Book Review: "The Year of the Gadfly"

Book cover: "The Year of the Gadfly" by Jennifer Miller

 

Jennifer Miller’s first book won some heavy-duty praise. Inheriting the Holy Land, a nonfiction account of an idealistic program that brings Israeli and Palestinian kids to Maine and helps them to hash out their differences, was blurbed by such luminaries as Madeleine Albright and Elie Wiesel, and deemed “a superb book on a crucial issue of our time” by School Library Journal. Miller ’08JRN, ’11SOA, said the Washington Post, was a “voice worth listening to.”

Seven years later, Miller’s voice is changing. Her second book is a novel called The Year of the Gadfly, and the gadfly in question, fourteen-year-old Iris Dupont, is nosy, shrewd, pesky, gimlet-eyed, and hard-bitten, for an adolescent. She is, in other words, an aspiring journalist, though she’s still growing into her toughness, which she also uses as a defense to counter her social unease. She’s soft as sponge cake inside.

A spunky new student matriculating at the fabled Mariana Academy, Iris is a know-it-all who covers her vulnerability with sass, a wiseacre whose obnoxiousness is so beyond the pale that it’s endearing. As one of her teachers says, “Of all my students she was the most eager, the most enthusiastic, and, unfortunately, the most exasperating.”

All of which makes us quickly grow fond of Iris, which is fortunate, because the plot she gets entangled in feels too knotty by half. It involves a series of switchbacks, double-crosses, and convoluted blackmail schemes, all hinging on the implausible death of a student many years earlier.
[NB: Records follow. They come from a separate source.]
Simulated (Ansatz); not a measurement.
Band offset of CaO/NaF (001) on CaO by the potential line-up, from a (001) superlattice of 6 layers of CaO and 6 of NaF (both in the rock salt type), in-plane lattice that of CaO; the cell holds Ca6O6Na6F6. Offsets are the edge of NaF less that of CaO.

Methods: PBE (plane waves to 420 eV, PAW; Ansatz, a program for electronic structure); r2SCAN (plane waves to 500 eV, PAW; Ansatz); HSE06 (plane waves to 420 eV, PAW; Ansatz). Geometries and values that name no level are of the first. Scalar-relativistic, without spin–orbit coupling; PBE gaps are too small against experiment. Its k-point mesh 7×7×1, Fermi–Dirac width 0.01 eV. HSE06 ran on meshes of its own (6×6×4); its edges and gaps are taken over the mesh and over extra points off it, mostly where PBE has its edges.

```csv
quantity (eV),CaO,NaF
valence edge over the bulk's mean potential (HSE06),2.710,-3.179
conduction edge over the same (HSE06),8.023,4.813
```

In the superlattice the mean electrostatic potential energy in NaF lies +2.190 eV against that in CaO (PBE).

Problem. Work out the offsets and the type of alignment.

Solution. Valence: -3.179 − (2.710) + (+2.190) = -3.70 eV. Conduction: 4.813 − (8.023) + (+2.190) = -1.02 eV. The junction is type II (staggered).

Still, the book has considerable charms. Miller has the conventions of prep-school lit securely in hand: the clique of cruel popular girls, and the awkward nerds who, when attempting to play baseball, get distracted by grasshoppers in the outfield. Mariana is the sort of place whose classrooms are full of students with copies of Ayn Rand stuffed in their back pockets, “guzzling information as if their brains were gas tanks.” A group of troublemakers, hiding behind pig masks, think they can restore an ancient code of honor by doing dishonorable things. Sleepover parties are ironic to a fault (“The idea is to illuminate the hypocrisy of clichéd teenage social interaction by actively confronting those clichés and thereby subverting them”). Self-pity is endemic. De rigueur complaints are perfectly over the top (another exclusive school is not only “worse than the state pen” but “like the sixth circle of hell”). Conspiracy theories abound, as do amateur detectives, on the lookout for clues! clues! clues! while waiting for something real to happen.

To the familiar prep-school staples our precocious protagonist adds some original wrinkles. Her version of an imaginary friend is the ghost of Edward R. Murrow, whom she consults for spiritual and journalistic advice, always addressing him by his last name in semi-affectionate jocularity. Wrapped in an overcoat and wreathed in cigarette smoke, the great man unburdens himself of such banalities as “We can deny our heritage and our history, but we cannot escape responsibility for the result” until Iris finally wearies of him, realizing he’s just as pretentious and flawed as the rest of us. Good riddance to the Camel haze!

The teenage angst in The Year of the Gadfly is miles more indulgent than the garden variety found in such recent boarding-school classics as Donna Tartt’s The Secret History and Curtis Sittenfeld’s Prep. Nary an eye in Gadfly is dry; nary a nostril is not raw from crying. Throats are constricted as though “bitten by something venomous,” lifelong friends are split apart “the way lightning splits a tree,” and getting through the day is “like slogging through four-foot snowdrifts.” In the span of one hyperbolic three-page section, not one but two characters pound their fists into lockers and countertops. Another is rumored to have tried to wipe the freckles off her body with Clorox. Miller is more inclined to name the problem (“angst is like the chicken pox—anyone under the age of twenty-five is susceptible) than to actually show it unfold.

On the other hand, the author is capable not only of putting together a winning main character but also of crafting one lovely sentence after another: “Her hair resembled a knotted ball of chestnut yarn.” “They were prone to spontaneous laughter as if their minds were linked by some mental open-source network.” “She just looked at me with those lusterless eyes, the color of a mildewed pond.” “The diner — the only one in town — glowed like a fluorescent fish tank.” “To my fourteen-year-old eyes, her large pink areolas were like ice-cream cones licked flat.” The descriptions of kissing alone justify the price of admission.

After such a mixed bag of a book, should Miller attempt another novel or go back to the sort of nonfiction that won her such accolades her first time out of the gate? I hope she chooses nonfiction. As Miller knows better than anyone, there is no shortage of real angst in the world for her to write about, without trying to spark fire from the damp twigs of high-school melodrama.